Riverdale S3E13: Requiem for a Welterweight
by thethreepennyguignol
You know when you’re deep in a dream, and everything seems to make sense? Like, you’re watching something on TV, and then you’re in the show, and then you’re dating one of the actors, and then you’re back watching that story unfold? How the logic bends and folds and falls in a way that just doesn’t make sense, and then you wake up, try to explain it, and can’t?

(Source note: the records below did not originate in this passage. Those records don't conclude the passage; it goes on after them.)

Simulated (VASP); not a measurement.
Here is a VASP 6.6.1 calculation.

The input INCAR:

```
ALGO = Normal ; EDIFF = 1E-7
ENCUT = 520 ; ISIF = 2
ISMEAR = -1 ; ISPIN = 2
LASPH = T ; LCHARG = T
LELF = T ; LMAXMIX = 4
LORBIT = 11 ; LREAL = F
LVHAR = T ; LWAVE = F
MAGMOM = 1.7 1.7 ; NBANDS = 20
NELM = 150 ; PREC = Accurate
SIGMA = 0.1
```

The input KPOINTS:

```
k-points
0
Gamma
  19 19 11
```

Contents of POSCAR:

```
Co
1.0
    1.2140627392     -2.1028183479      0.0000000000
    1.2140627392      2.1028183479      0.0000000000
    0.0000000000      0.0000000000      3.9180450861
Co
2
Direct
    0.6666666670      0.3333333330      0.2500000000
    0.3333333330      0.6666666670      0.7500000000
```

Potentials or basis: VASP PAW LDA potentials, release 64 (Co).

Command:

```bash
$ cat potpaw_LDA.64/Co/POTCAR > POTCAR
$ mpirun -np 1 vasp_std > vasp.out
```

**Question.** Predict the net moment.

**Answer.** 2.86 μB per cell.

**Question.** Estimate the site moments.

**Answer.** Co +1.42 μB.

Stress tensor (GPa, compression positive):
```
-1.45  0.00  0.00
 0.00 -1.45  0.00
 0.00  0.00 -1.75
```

Well, I think during Riverdale’s three-week break away from broadcast, I might have finally woken up from the dream that rendered what the hell was going on even remotely logical at last. Call it a fond hangover from the first half of this season, which was genuinely wonderful in so many ways – witty, over-the-top, high-camp with a side of high-fashion – but I’ve been far softer on the last half-dozen episodes than I ever should have been. And it was this week’s return, Requiem for a Welterweight, that has finally pushed me over the edge.
The episode centres on Archie, turning to boxing under the tutelage of the ex-Sheriff Keller. Elsewhere: Jughead and his mother, newly arrived in Riverdale, are trying to consolidate the Serpent’s power after Cheryl and Toni created a girls-only gang to counter them, while Veronica and her family are still tied up in a bizarre gangster movie hierarchy as Alice goes to get baptized/murdered by the farm and – wait, no, actually, let’s just interrogate those for a second.
First, the Archie story. To say this plot has come screaming in out of the clear blue sky is to do a disservice to clear blue skies; Riverdale hadn’t done a boxing movie parody yet, so it came up with the vaguest, thinnest excuse to throw one in there over a canoodling Josie soundtrack just…because. Because Riverdale’s plotting has come down to “what haven’t we done yet?” and we’re not even three full seasons in. Suffice to say I don’t like this plot, at all, obviously, and I’m dissapointed KJ Apa is stuck back on Thankless Leading Man duty after a really solid run. Why is he dating Josie? Can we just…not with the love interests, for one singular moment? Ugh.
With regards to Jughead’s plot: Yes, it’s nice to have Gina Gershwin around for a while, but her plot is calling on her talents as an actress about as much as the ones for her one-time husband and son have done, which is to say, not a fucking lot. Perhaps getting her to say the gang name “Ghoulies” is the show’s last-ditch effort to get me to take it seriously, I don’t know. Lili Reinhart and Madchen Amick have great chemistry and their story is by far the one that pops the brightest, but it’s all decidedly predictable for Riverdale – oh, so the evil cult turns out to be an evil cult? Colour me shocked. I’m a softcore defender of Veronica’s familial gangstery plot, but how many times can Mark Conseulos waggles his eyebrows threateningly over a glass of wine before I get tired of it (stupid question, because I never would, but you feel me)?
I have always been a big fan of this show partly because of how wildly random it seemed to be, but most of that randomness at least came from a place of actual entertainment, not just “well, why not?”. This episode felt like a dull stasis of existing storylines (Veronica’s, Betty’s) to make way for bizarre and uninteresting movement in new ones (Archie the boxer, Jughead’s criminal familial empire). And, you know, I can put up with a lot of bullshit from this show – my God, so fucking much – but when it fails to entertain amongst the batshittery, I’ve got to hit my snooze button and pretend it’s not time to get up yet.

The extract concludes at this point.